EVERY time my father goes to make a special soup (i.e. pea soup, lobster bisque, french onion) the hunt begins. Not for any obscure ingredient or cooking utensil, but the recipe. Oddly, each and every time my dad swears that it is on yellow paper and he “just saw it a few days ago.” Riiiighhhht, it would be easier to just go to a cookbook or computer and print out a new recipe, but nooooo. That would be a culinary sin of sorts. According to him, his recipe is different and better and “he just saw it.” After about 10 minutes of my father tearing up the kitchen, my mother reluctantly joins in. Two minutes later, the folded, wrinkled, stained recipe is found and the cooking commences. Needless to say this gets old pretty damn fast.
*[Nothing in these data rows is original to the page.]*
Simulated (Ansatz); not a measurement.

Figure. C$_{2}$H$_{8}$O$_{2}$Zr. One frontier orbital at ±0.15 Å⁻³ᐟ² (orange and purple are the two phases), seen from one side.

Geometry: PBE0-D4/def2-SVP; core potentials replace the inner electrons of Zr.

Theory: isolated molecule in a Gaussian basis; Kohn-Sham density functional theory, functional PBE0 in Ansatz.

I could have just put all of the handwritten recipes in a binder or folder, but that wouldn’t be fun and wouldn’t be an obvious place to look. So I found TasteBook, a service that allows you to design your own cookbook. It was like the clouds parted and the choirs started to sing, I found a solution to our annoying recurring issue. I hastily ran to the kitchen, well I walked swiftly, and gathered up any old crappy piece of paper that resembled a recipe. About an hour later I had finished my masterpiece, a cookbook with all of our favorite recipes on nice clean pages in a colorful binder. All in all, the cookbooks cost $19.95 each, but it was sooooo worth it.
Gone are the countless hours looking for wrinkly recipes, the tornado that was my father looking around and now our favorites recipes are just at our fingertips. Is $19.95 kinda pricey for a cookbook, yup, but everytime my father gets an idea to cook, I just realize that I bought back 15 minutes of our lives.
As a thank you for reading, here is our recipe for French Onion Soup….just don’t print it out on yellow paper!
3 Tbs butter (plus a little more)
3 large onions-thinly sliced
1Tbs flour
½ Tsp salt
Ground black pepper
5 c beef broth
4 slices French bread
4 Tbs grated Parmesan cheese
4 Tbs grated Swiss cheese
In a heavy pan melt the butter, add the sliced onions and cook slowly (stirring occasionally) until golden.
Sprinkle in the flour and stir for a few minutes.
Season with salt and pepper.
Add the broth, stirring constantly.
Bring to a boil, lower heat and let simmer partially covered, for 30 minutes.
Toast the bread in oven until brown.
Place in oven proof bowls.
Preheat broiler.
Sprinkle the breat with Parmesan cheese.
Pour soup over the bread and top with Swiss cheese.
Brown cheese under broiler and serve immediately.